The Mathematics of Relationship

To have a fulfilling relationship (the 1), you must be willing to uncover the concerns, the expectations and the focus of the 1 X 1 together.

February 14, 2018

If you  were to describe a human relationship simply as one person plus another, you would receive little argument from anyone. It’s the way people think.

The way people ordinarily look at relationships can be described mathematically as 1+1 = 2. Remember the famous line from a movie “you complete me”? A relationship is one person added to or joined to another and makes a bigger, better, more whole person. The form and depth of the relationship is determined by the form and depth of the joining, but it is still 1+1 = 2.

What most fail to see is that the 1 + 1 way of looking at a relationship inevitably leads to credit and blame in relationships. When a relationship is going well, you tend to see that as 1 + 1, as both 1’s are adding to the relationship.

When a relationship is not going well, it must be that one of the 1’s is at fault. Mathematically, it’s 1 – 1 = 0. One of the 1’s is subtracting from the relationship and must be to blame for it not working. A soon as blame happens, the experience of being in relationship becomes missing.

When you take a moment to look, and you realize that no relationship escapes disappointments, upsets and frustrations, you’ll also realize that no relationship avoids blaming and fault-finding. It’s built in. It comes with the territory. One 1 will be blamed for what’s not working. It is inevitable. Blaming is inescapable in people’s common, automatic, 1 + 1  and 1 – 1 way of thinking of relationship.

If, however, you look from a different mathematical equation, 1 = 1 X 1, you will see relationship differently. With no addition or subtraction, it is difficult to assign credit or blame to one or the other. What happens in the relationship is not determined by one or the other. It is determined by how you are together.

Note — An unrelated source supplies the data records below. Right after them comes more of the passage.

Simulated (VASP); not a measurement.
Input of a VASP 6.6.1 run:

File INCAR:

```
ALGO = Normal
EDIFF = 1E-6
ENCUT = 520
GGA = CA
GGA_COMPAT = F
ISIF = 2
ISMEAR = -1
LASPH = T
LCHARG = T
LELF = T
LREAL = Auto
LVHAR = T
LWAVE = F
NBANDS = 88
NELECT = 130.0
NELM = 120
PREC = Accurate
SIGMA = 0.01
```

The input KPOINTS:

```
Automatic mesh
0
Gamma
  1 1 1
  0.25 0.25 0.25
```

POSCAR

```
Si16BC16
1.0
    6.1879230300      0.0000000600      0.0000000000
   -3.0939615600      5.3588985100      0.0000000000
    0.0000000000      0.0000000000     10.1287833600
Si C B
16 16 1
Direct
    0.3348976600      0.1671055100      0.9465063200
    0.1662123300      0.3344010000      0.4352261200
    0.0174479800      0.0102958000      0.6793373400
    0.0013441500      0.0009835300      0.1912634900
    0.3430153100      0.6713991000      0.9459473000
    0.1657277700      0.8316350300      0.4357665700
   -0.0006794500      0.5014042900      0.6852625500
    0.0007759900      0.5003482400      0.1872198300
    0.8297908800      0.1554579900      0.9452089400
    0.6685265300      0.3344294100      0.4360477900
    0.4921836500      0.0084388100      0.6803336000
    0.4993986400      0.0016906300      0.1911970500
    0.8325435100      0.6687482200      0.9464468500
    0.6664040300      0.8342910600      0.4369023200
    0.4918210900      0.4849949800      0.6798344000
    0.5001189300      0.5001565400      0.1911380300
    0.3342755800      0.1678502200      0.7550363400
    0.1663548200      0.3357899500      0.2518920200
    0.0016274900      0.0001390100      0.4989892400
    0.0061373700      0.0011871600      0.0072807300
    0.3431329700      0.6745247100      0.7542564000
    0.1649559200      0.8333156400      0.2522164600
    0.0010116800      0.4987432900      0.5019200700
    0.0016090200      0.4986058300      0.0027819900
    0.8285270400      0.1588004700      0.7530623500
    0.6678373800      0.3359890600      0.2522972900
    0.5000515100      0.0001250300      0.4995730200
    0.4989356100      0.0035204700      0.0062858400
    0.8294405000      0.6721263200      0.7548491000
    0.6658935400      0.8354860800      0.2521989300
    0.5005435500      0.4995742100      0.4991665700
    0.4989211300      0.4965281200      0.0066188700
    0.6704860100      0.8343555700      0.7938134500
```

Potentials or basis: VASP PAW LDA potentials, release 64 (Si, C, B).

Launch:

It’s becomes likely that there is something in how you are together, something in the design of the relationship itself that you have been unaware of (while blindly blaming each other and yourselves), that is producing the upsets, disappointments and frustrations in your relationship.

To have a fulfilling relationship (the 1), you must be willing to uncover the concerns, the expectations and the focus of the 1 X 1 together.